Leaf entries occupy two consecutive slots (key, val); sub-trie entries
occupy one slot holding a child node pointer. The two kinds are
distinguished by the bitmap alone: if the bit for a slot is set and the
corresponding entry is a key (not a node), it is a leaf; otherwise it is a
sub-trie. In practice the code uses a separate "node bitmap" and a "value
bitmap" pair in some node variants, but the 3.14 implementation collapses
this to a single bitmap with a sign convention for sub-trie slots.
W_ArrayNode is created when a bitmap node overflows past 16 entries. It
holds exactly 32 slots and needs no bitmap: index equals (hash >> (5*depth)) & 0x1f directly.

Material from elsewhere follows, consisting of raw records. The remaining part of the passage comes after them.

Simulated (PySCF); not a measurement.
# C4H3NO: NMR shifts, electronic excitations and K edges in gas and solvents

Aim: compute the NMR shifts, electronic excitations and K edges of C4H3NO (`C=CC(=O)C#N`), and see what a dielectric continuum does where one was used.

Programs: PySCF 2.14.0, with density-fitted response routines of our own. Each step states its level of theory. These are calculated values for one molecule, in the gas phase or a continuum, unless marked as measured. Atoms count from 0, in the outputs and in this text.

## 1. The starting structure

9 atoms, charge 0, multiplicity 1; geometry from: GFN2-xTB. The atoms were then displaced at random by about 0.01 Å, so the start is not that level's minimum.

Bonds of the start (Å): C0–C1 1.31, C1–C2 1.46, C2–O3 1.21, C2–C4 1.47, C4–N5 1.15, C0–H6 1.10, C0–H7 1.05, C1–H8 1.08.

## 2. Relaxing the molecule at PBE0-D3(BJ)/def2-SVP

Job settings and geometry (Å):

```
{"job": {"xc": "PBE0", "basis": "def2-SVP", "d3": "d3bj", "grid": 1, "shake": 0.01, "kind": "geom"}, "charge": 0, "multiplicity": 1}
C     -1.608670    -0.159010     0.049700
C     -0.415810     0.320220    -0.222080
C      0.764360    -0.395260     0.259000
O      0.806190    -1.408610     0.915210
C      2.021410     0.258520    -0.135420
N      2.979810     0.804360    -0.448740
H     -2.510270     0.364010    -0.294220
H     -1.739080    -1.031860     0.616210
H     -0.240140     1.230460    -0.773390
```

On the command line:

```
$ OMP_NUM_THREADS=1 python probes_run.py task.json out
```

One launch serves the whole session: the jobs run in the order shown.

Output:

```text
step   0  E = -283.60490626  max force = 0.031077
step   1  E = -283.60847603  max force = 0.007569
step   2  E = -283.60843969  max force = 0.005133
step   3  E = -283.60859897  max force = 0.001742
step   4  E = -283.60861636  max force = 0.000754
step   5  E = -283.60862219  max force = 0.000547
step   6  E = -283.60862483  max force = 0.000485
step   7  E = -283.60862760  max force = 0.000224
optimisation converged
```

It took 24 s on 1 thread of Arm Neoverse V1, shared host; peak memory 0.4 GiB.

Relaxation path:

_PyHamt_Assoc — bitmap update and node split (lines 281 to 560)
cpython 3.14 @ ab2d84fe1023/Python/hamt.c#L281-560
static hamt_node_assoc_t
hamt_node_bitmap_assoc(PyHamtNode_Bitmap *self,
uint32_t shift, Py_hash_t hash,
PyObject *key, PyObject *val,
int *added_leaf)
{
uint32_t bit = hamt_bitpos(hash, shift);
uint32_t idx = hamt_bitindex(self->b_bitmap, bit);
if (self->b_bitmap & bit) {
/* slot exists */
PyObject *key_or_node = self->b_array[2 * idx];
if (IS_BITMAP_NODE(key_or_node)) {
/* recurse into child node */
...
}
/* leaf: compare keys */
int cmp = PyObject_RichCompareBool(key_or_node, key, Py_EQ);
if (cmp > 0) {
/* same key: replace value */
return hamt_node_bitmap_new_copy_assoc(self, 2*idx+1, val);
}
/* collision at this level: push both into a new sub-node */
...
} else {
/* new slot: insert */
...
}
}
hamt_bitpos isolates the 5-bit chunk at the current depth:
1u << ((hash >> shift) & 0x1f). hamt_bitindex counts set bits below that
position: __builtin_popcount(bitmap & (bit - 1)). Together they give the
array index in O(1).
When two keys map to the same 5-bit chunk at the same depth, the code creates
a new deeper bitmap node containing both. When two keys have identical full
hashes a W_CollisionNode is created instead. Either way the old bitmap node
is never modified; a new one is allocated with the updated slot.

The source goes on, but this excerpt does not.